‘TUF Nations: Canada vs. Australia’ Recap: Episode 12

By: Mike Whitman
Apr 3, 2014






The second welterweight finalist will be decided tonight, as Team Canada’s Olivier Aubin-Mercier locks horns with Australian Richard Walsh to earn a crack at Chad Laprise and a six-figure UFC contract.

Tonight’s episode leads off with the coaches’ challenge, and it is one of the show’s more inventive competitions to date. Patrick Cote and Kyle Noke will compete for the inaugural and imaginary French-Canadian Lumberjack Moose Cup by participating in three events: the ax throw, the crossbow marksmanship duel and the old-timey hand-saw sprint. Additionally, a fat $20,000 in American cash is on the line.

Noke can’t find his mark during the ax throw, which Cote wins after burying the blade into the target on his third and final try, prompting Team Canada to erupt like the Habs just won the Stanley Cup. In the crossbow competition, both coaches graze a hanging apple with their second shot, but Noke pulls a Robin Hood with his final attempt, piercing the center of the fleshy fruit.

With the score tied 1-1, the coaches will now take hold of the long, spiny-toothed hand-saw. Noke cuts through the designated log in 49.33 seconds, but “The Predator” does him one better, making his last stroke at 41.87 and winning the $20,000 that some pretty girl has been holding this entire time. After she hands Cote the dough, the fighters feast on spit-roasted moose, bear, bison and deer.

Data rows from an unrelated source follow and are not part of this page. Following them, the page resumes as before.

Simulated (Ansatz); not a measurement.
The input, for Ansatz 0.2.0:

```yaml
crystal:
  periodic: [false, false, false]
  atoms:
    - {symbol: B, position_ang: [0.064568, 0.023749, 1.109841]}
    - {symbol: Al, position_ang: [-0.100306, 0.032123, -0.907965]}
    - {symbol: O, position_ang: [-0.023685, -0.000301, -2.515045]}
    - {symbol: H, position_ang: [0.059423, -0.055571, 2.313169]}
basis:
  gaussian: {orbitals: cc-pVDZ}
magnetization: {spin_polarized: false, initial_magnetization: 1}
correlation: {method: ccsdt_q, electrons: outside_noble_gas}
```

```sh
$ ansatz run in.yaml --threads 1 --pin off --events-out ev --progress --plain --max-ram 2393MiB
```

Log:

Back in the gym, Team Australia assistant coach Izzy Martinez brings in guest coach David Silva, a two-fight pro and NCAA Division III All-American wrestler. Silva takes the men through a grueling workout that focuses on their wrestling and conditioning. Walsh has no intention of going to the ground with Aubin-Mercier, and he trains to circle away from the Canadian’s power hand.
On the other side, Aubin-Mercier pushes aside comparisons to Georges St. Pierre and asserts that if he could match half of St. Pierre’s accomplishments that he would feel proud of his career.

Meanwhile, some of the Canadians have taken the liberty of defacing the identification pictures in the Team Australia locker room. The Aussies discover the juvenile vandalism after practice, and they take it more seriously than anyone ever should. Brendan O’Reilly responds by decapitating and eviscerating Team Canada’s stuffed moose.

Back in the real world, Walsh works on escaping back control in case he ends up in a worst-case scenario with Aubin-Mercier, whose ground game is top-notch. Mentor and training partner Nordine Taleb lauds the young buck’s skills and does his best to emulate Walsh in Aubin-Mercier’s final sparring session.

Aubin-Mercier checks in at 169 pounds, while Walsh tips the scales at 171. The welterweights make their final preparations and then step into the Octagon, trading low kicks before Walsh sticks his younger foe with a stiff right straight. Walsh controls the distance well and finds a home for the right twice more, but he eats a pair of hard body kicks in return. Aubin-Mercier connects with a right uppercut and left hook before hitting a takedown against the cage. Though Walsh pops back to his feet, Aubin-Mercier grabs a rear waist lock and then secures over-under control as he drags the Aussie to the mat. From there, the result is academic, as the southpaw sinks his hooks and secures a fight-ending rear-naked choke.

With his victory, Aubin-Mercier now joins countryman Laprise in the welterweight final. Meanwhile, Walsh is understandably broken up about his defeat. He heads to the shower and comes back clean-shaven, his massive beard left behind in the washroom.